Performance analysis of SPI drivers for ATBEN
=============================================

This was originally posted on April 10 2013 to the linux-zigbee and
the qi-hardware list. The URLs have been updated for stability.

Note that the code referenced in this analysis is meant to illustrate
the general concepts. Some variants have been dropped since and the
ones still in existence have been cleaned up and debugged in
preparation for upstream submission. The current versions can be
found in https://github.com/wpwrak/ben-wpan-linux


What this is all about
----------------------

The ATBEN board on the Ben NanoNote needs a bit-banging SPI driver.
There are several ways to implement this, ranging from reuse of the
generic spi-gpio driver to an optimized driver that's specific for
this platform.

I implemented several such approaches and measured their performance
in the Ben NanoNote. Below are my findings.

Comments welcome.


Cast and characters
-------------------

spi_atben_gpio: NanoNote-specific framework for setting up the
AT86RF230/1 with SPI-GPIO or one of the optimized drivers (below).
The name derives from spi_atben (see below) and should be changed
(maybe to atben_spi or atben_spi_gpio ?) since it is not an SPI
driver but merely a framework that provides configuration data and
performs miscellaneous platform setup.
https://github.com/wpwrak/ben-wpan-linux/blob/perfcomp/drivers/net/ieee802154/spi_atben_gpio.c

spi_atben: like spi_atben_gpio, but contains a highly optimized
SPI driver for the ATBEN configuration in the Ben NanoNote.
https://github.com/wpwrak/ben-wpan-linux/blob/perfcomp/drivers/net/ieee802154/spi_atben.c

spi-jz4740-gpio: SPI-GPIO driver optimized for the Jz4740. Uses the
optimized register accesses from spi_atben but pin assignment is not
restricted to ATBEN. The only limitation is that MOSI, MISO, and
SCLK must be on the same port.
https://github.com/wpwrak/ben-wpan-linux/blob/perfcomp/drivers/spi/spi-jz4740-gpio.c

spi-gpio-atben: task-specific SPI-GPIO driver using the #include
"spi-gpio.c" method. Replaces gpiolib functions with register
accesses specific to the ATBEN configuration in the Ben NanoNote.
Note that some of the code could be moved into Jz4740
architecture-specific GPIO support.
https://github.com/wpwrak/ben-wpan-linux/blob/perfcomp/drivers/spi/spi-gpio-atben.c

In the following sections, we abbreviate the stack configurations
as follows:

Abbreviation	Framework	Transport	Chip driver
---------------	---------------	---------------	-----------
spi-gpio	spi_atben_gpio	spi-gpio	at86rf230
spi-gpio-atben	spi_atben_gpio	spi-gpio-atben	at86rf230
spi-jz4740-gpio	spi_atben_gpio	spi-jz4740-gpio	at86rf230
spi_atben	spi_atben			at86rf230


Measurements
------------

Access time to AT86RF231 registers and buffer, in microseconds, on
an otherwise idle Ben NanoNote:

Driver		read from 0x51		read 120 bytes from buffer
|		|	write 0x0a to 0x15	write 1 byte to buffer (0x33)
|		|	|	read 1 byte from buffer	write 120 bytes
|		|	|	|	|	|	|
spi-gpio	 81	 85	186	1696	 97	1596
spi-gpio-atben	 63	 59	123	 498	 65	 437
spi-jz4740-gpio	 10	  8	 21	 280	 10	 231
spi_atben	 10	  7	 21	 280	 10	 230

Data rate for hypothetical buffer accesses of infinite length.
I.e., kbps = 1000*119*8/(t_write120-t_write1)

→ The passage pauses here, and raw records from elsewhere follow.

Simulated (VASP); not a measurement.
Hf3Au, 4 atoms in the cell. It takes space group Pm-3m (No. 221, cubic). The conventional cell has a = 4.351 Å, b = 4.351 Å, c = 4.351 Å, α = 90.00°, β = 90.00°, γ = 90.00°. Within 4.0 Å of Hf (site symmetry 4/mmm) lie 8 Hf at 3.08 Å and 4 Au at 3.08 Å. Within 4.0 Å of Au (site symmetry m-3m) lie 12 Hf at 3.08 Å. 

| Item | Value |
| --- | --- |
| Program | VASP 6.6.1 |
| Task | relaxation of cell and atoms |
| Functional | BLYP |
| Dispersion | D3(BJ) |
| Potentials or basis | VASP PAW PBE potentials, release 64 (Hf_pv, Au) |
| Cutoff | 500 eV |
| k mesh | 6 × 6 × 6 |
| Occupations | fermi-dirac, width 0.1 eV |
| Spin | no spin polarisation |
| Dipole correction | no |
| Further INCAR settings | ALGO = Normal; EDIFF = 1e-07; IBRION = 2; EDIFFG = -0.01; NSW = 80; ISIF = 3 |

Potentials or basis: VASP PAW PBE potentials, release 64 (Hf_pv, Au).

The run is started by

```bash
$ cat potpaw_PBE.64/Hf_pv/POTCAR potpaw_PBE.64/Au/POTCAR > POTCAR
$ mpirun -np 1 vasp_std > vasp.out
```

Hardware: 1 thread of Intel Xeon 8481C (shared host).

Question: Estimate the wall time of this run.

Driver		buffer read (kbps)	buffer write (kbps)
---------------	-----------------------	-------------------
spi-gpio	 630			 635			
spi-gpio-atben	2549			2559
spi-jz4740-gpio	3676			4308
spi_atben	3676			4327

At the air interface, IEEE 802.15.4 has a data rate of 250 kbps.
The AT86RF231 transceiver also supports non-standard higher data
rates up to 2 Mbps.

Driver(s)				Code size (lines)
---------------------------------------	-----------------
spi_atben_gpio				 128
spi_atben_gpio + spi-gpio-atben		 128+ 53
spi_atben_gpio + spi-jz4740-gpio	 128+416
spi_atben				 423


Computational cost
------------------

The high-level operations of sending and receiving produce the
following major low-level operations:

Operation	register	buffer		waitqueue
		read	write	read	write
---------------	-------	-------	-------	-------	---------
reception	1	-	1	-	1
transmission	9	4	-	1	1

Using the measured data from above, we get the following total
computational overhead in microseconds, without considering the
waitqueue scheduling delay:

Driver		reception		transmission
		1	120	127	1	120	125 (bytes)
---------------	-------	-------	-------	-------	-------	-------
spi-gpio	 267	1777	1866	1166	2665	2727
spi-gpio-atben	 186	 561	 583 	 868	1240	1256
spi-jz4740-gpio	  31	 290	 304 	 132	 353	 362

Note that the minimum frame length in IEEE 802.15.4 is 5 bytes.
The values for 125 (excluding CRC) and 127 (including CRC) bytes
are extrapolated.

According to [1], maximum-sized frames can be sent/received,
including CSMA/CA and acknowledgement, at a rate between one
every 4928 us and one every 7168 us.

We would therefore get the following maximum CPU load:

Driver		Reception	Transmission
---------------	---------------	------------
spi-gpio	38%		55%
spi-gpio-atben	12%		25%
spi-jz4740-gpio	 6%		 7%


Observations
------------

spi-gpio needs the smallest amount of new code but is also very
inefficient, making it questionable whether this configuration
would yield acceptable performance in regular use.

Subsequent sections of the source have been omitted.